Because those "chowderheads" are aware of the facts that:
1) We have no space tugs
2) Space tugs still cost money to operate (ion engines still use fuel, just less of it)
3) All craft break, even tugs, and in-space maintenence is ungodly expensive
4) Due to widely differing debris orbits and the need to match your target's orbit, it could take an ion engine years *per particle*.
5) The stuff is seen as junk for a reason.
6) There is no in-space forge, either researched or built or launched. Developing one would be a massive (unfunded) research project
7) There is no in-space casting facility. See above.
8) There is no in-space welding infrastructure. See above.
9) Any in-space manufacture would cost a fortune due to the extremely high labor and maintenence costs.
10) Any of the necessary components (tug, forge, casting, welding) could outright fail, making the entire system worthless.
All for what benefit -- eliminating one launch per several *thousand* pieces of debris captured? Great plan there. It's just not realistic, nor economical. Apparently non-"chowderheads" aren't aware of this.
Monkeywrench Ex Machina.
Not really. Decay time due to drag for LEO is fairly short. Debris in orbits below 300 km (where ISS lives) falls in less than 30 days. Debris up by the Hubble can stay up for years, but will fall eventually. Here is a chart of orbital decay vs. altitude.

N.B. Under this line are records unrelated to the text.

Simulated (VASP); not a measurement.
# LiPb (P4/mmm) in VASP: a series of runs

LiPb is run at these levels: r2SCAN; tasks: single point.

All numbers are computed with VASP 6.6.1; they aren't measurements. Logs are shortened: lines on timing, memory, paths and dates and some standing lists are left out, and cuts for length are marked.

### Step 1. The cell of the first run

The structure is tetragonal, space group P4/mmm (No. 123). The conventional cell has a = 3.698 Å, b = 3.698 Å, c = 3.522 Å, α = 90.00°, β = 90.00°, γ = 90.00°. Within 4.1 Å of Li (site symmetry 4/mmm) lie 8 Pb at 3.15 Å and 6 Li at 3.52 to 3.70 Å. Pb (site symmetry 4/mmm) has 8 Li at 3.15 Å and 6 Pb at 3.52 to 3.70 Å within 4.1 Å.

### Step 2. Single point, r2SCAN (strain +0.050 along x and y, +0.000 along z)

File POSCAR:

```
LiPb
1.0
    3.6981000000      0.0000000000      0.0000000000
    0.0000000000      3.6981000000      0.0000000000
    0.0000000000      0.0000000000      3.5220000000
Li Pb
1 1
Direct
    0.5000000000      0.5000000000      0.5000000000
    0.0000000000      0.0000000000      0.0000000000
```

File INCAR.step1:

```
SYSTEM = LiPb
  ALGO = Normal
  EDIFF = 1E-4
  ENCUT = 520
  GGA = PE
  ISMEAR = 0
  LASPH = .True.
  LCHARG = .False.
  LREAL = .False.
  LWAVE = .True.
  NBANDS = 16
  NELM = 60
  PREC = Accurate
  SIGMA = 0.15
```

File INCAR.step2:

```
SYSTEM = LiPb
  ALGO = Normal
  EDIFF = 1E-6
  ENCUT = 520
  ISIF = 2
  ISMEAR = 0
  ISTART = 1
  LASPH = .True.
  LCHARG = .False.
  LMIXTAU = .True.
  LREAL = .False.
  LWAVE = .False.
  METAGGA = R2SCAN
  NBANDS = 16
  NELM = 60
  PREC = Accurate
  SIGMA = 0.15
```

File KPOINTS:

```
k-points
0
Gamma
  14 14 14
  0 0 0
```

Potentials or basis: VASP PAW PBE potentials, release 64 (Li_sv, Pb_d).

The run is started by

This is correct. At low enough altitudes space debris does not cause a run-away debris scenario. This point was made in the New York Times article - if the Chinese had conducted their test at the ISS orbital altitude there would be no long term problem (just a medium term one for the ISS).
In fact drag automatically clears debris below about 700 km, eventually, but not above that altitude. There was a good article on this a year ago in Science: "Risks in Space from Orbiting Debris" by Liou and Johnson (20 January 2006: Vol. 311. no. 5759, pp. 340 - 341). They published a debris vs altitude chart for 2004, 2104, and 2204 showing that (assuming nothing else is launched into space), the existing debris cloud would be entirely cleared below 400 km in 100 years, and at least reduced below today's density between 400 and 700 km. Above that altitude the density keeps climbing century after century. By far the worst hazard is between 800 km and 1050 km.
This limits the hazard to a certain band of orbital altitudes, a fact not brought out in the news article. It isn't a denial of space by any means, but it is a significant restriction on usable orbits.
Starships were meant to fly, Hands up and touch the sky - Nicky Minaj
This is *hugely* interesting.
This looks at the economics of how "space garbage collectors" might be managed.
"Planetes" is an outstanding anime - *very* well thought out for the medium-term future of space development. It has a richly envisioned, deeply layered world w/Power struggles (political, corporate), collapse of petroleum economy, widening divide between 1st & 3rd world economies. It is a Very well crafted series; a rich tapestry woven of thought provoking ideas.
The gui "interface" they designed for the space suits is reason enough to watch it. It is Frickin' Cool!
The story line is Exceptionally well done, too.
(Oh yeah, first rate animation is a bonus; nice to see, too.)